Ronaldo returns to Brazil, joins Corinthians
SAO PAULO, Brazil -- Three-time FIFA player of the year Ronaldo joined the Brazilian team Corinthians on Friday, returning to his home country and ending months of speculation about his future.
The 32-year-old striker sustained a major knee injury in February that ended his time at the Italian club AC Milan.
"It's going to be a huge challenge and we are committed to winning," said Ronaldo, donning a Corinthians jersey at a news conference. "I thank Corinthians for giving me this opportunity, for opening their doors and embracing me during my recovery."
Asked when he might play again, Ronaldo said "soon."

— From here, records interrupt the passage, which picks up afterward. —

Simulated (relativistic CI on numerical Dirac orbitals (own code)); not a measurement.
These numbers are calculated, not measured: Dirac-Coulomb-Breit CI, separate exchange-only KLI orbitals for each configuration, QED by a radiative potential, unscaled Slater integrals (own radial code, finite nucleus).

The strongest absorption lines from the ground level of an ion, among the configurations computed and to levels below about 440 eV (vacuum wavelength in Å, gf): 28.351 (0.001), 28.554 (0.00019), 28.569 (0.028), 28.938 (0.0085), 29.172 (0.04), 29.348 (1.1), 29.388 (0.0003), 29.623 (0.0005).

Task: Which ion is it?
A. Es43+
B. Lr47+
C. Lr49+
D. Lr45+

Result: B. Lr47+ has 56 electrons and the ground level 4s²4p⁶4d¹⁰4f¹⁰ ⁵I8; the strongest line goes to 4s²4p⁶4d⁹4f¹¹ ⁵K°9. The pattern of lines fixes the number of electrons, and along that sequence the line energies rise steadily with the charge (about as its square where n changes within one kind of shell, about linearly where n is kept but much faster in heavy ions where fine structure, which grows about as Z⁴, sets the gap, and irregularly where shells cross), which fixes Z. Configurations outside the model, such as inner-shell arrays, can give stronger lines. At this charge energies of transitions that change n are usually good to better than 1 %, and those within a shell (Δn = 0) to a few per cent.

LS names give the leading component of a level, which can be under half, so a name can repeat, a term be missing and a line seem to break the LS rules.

"I'll have to show it on the field," he said. "Off the field it is only words, some pretty, some ugly. But football is proven on the field."
While the glamour and money will be considerably less than what he's accustomed to in European soccer, Ronaldo said he is happy to play in Brazil.
"I love football. I've been a professional since I was 15," he said. "But I only played one year in Brazil. I've missed my country and family a lot."
Ronaldo signed a one-year deal with the Sao Paulo club this week with a one-year option. It included a clause allowing him to cancel the deal at any time. Brazilian media reports said he will be paid $169,000 a month. At the height of his career, he commanded $8 million a year in salary.
Marcio Gobbi, vice president of Corinthians, denied that the club signed Ronaldo strictly for business reasons -- the team already has sold thousands of Ronaldo jerseys.
"Ronaldo isn't here for marketing; he is here to play," he said. "Brazilian football deserves the return of the best player of recent times."
For months Ronaldo has said various European clubs were interested in him: Manchester City, Paris Saint-Germain and Italy's Siena among them.
For the past four months, he has been training with his hometown club Flamengo -- his declared favorite team. Flamengo fans regarded his signing with Corinthians as treachery. But by Friday, it seemed fans had moved from the anger to acceptance.
"He's washed up, you know. At the end of his career," taxi driver Bernardo Souza Pontes said. "It's not right, the way he left us, but it isn't a great loss, either."